The Chinese Space Agency was easy to find information for, or rather the lack of. Their website is most likely purposefully cryptic and lacking in any future details.
NASA has the lead for future plans, with previously cancelled missions back on the boards. Most exciting for me, because I have an interest in exoplanets, is the formerly cancelled Kepler Mision. Schedules for launch in 2009, the Kepler space telescope will be the largest so far at 0.95 meters (mirror diameter). The telescope will stare at a single field betweeen the star Vega (in Lyra) and Cygnus measuring the brightness of 100,000 G, K and M-class stars. The goal is to measure the brightness changes of an Earth sized body transiting the host star.
Other missions:
- Dawn, launched on September 27, 2007 will visit the largest asteroids in our asteroid belt
- Phoenix will launch next year for a visit to Mars in the search for water.
- In keeping with the Mars theme, the Mars Science Laboratory is in the design stages.
- The Lunar Reconnaissance Orbiter will visit the Moon (obviously) to prepare for future human exploration.
- Finally, the NuSTAR Mission is in the preliminary design stages that will look for Black Holes.

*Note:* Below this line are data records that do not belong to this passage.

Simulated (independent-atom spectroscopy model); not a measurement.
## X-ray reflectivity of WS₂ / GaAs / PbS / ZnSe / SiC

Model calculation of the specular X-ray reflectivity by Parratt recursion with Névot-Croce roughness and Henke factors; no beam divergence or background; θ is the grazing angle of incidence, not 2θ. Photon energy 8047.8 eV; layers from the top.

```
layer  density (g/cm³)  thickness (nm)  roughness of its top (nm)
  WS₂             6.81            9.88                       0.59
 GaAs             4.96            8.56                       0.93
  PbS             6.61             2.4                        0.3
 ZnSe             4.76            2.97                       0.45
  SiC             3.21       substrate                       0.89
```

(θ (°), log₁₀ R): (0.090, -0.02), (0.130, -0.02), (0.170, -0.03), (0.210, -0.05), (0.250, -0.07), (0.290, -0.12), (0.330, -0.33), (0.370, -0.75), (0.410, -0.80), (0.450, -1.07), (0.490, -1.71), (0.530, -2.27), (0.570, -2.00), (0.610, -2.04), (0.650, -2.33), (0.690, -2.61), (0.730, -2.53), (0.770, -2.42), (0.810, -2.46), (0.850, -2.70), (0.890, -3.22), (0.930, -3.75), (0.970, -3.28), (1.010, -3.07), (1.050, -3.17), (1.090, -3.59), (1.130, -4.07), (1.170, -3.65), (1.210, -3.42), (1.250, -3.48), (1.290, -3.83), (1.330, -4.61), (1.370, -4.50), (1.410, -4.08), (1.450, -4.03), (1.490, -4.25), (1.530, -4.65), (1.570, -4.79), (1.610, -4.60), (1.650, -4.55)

The ESA (European Space Agency) is in a quiet stage of mission planning with only the BepiColumbo probe in the design stages. With a launch in August 2013, this probe will visit the planet Mercury and will study how a planet evolved close to its parent star.
The Japanese are busy with a few projects as well:
- SELENE, Japan's first visit to the moon with any spacecraft, was launched on September 14, 2007.
- Solar-B launched on September 21, 2006 for study of our Sun.
- Planet-C is in the design stages for a visit to Venus.
That is all for now. If any new missions creep up I'll post the information here.